Suppose that there is a spillway from each upstream body of water to the lower body of water with a flow that is proportional to the square root of the reservoir height. There is no outflow from the Great Salt Lake except due to evaporation. Develop a simplified dynamic model of the height change in each reservoir from water mass balances. Below are constants such as area (km^{2}) and usage requirements (km^{3}/yr), inlet and outlet flow correlations (km^{3}/yr), evaporation correlations, and initial conditions for the volumes (km^{3}).

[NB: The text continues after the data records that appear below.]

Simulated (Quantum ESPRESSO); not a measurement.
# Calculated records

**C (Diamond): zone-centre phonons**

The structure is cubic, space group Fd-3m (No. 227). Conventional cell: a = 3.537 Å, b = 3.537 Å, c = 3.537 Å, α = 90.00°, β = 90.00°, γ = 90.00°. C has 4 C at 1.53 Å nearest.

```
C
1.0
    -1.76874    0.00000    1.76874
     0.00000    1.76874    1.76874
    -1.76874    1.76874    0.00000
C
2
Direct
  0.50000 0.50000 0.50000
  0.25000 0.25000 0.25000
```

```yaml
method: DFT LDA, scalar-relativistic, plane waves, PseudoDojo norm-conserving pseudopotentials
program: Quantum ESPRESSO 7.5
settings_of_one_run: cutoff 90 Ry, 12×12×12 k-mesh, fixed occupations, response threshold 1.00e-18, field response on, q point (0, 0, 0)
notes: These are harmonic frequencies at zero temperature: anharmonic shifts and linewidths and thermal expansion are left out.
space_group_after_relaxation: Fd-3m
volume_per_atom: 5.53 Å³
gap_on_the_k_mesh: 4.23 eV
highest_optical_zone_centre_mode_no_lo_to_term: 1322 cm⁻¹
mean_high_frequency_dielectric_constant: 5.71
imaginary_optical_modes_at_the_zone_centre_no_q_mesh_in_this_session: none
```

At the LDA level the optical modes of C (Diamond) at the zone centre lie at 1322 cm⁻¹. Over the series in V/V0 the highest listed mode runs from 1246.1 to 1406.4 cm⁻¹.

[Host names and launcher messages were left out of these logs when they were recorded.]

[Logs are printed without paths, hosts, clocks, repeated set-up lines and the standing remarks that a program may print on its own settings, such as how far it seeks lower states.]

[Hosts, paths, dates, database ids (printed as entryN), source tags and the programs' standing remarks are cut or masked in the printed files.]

Outflow River Rates (km^{3}/yr) with height in meters V_{flow_out1}= 0.030 sqrt(h_{1}) V_{flow_out2}= 0.015 sqrt(h_{2}) V_{flow_out3}= 0.060 sqrt(h_{3}) V_{flow_out4}= 0 Evaporation Rates (km^{3}/yr) V_{evap}= 0.5e-5 * Area, for salt water (Great Salt Lake) V_{evap}= 1e-5 * Area, for fresh water (all others) Inflow Rates (km^{3}/yr) V_{flow_in1}= 0.13 (June-Feb), 0.21 (Mar-May) V_{flow_in2}= V_{flow_out1}V_{flow_in3}= V_{flow_out2}V_{flow_in4}= V_{flow_out3}Usage Requirements (km^{3}/yr) V_{use1}= 0.03 V_{use2}= 0.05 V_{use3}= 0.02 V_{use4}= 0.00 Area of Reservoir / Lake (km^{2}) A_{1}= 13.4 A_{2}= 12.0 A_{3}= 384.5 A_{4}= 4400 Initial Volume of Reservoir / Lake (km^{3}) V_{1}= 0.26 V_{2}= 0.18 V_{3}= 0.68 V_{4}= 22.0

Simulate the height of the reservoirs (in meters) over the course of a year, starting in January, with higher inlet flowrates in the spring due to melting snow. Use a mass balance to describe the change in volume and height of each body of water. This is a simple simulation model that assumes no active control. In actual practice, water outlet flows are actively managed to maintain reservoir levels for recreation, provide sufficient river flow rates, limit river flow rates to avoid flooding, and serve agricultural and community needs. Utah Lake and the Great Salt Lake also have additional inlet sources such as the Payson River (Utah Lake) and the Weber River and Bear River (Great Salt Lake) that are not considered in this simulation.

#### Solutions

from gekko import GEKKO

import numpy as np

#Initial conditions

c = np.array([0.03,0.015,0.06,0])

areas = np.array([13.4, 12, 384.5, 4400])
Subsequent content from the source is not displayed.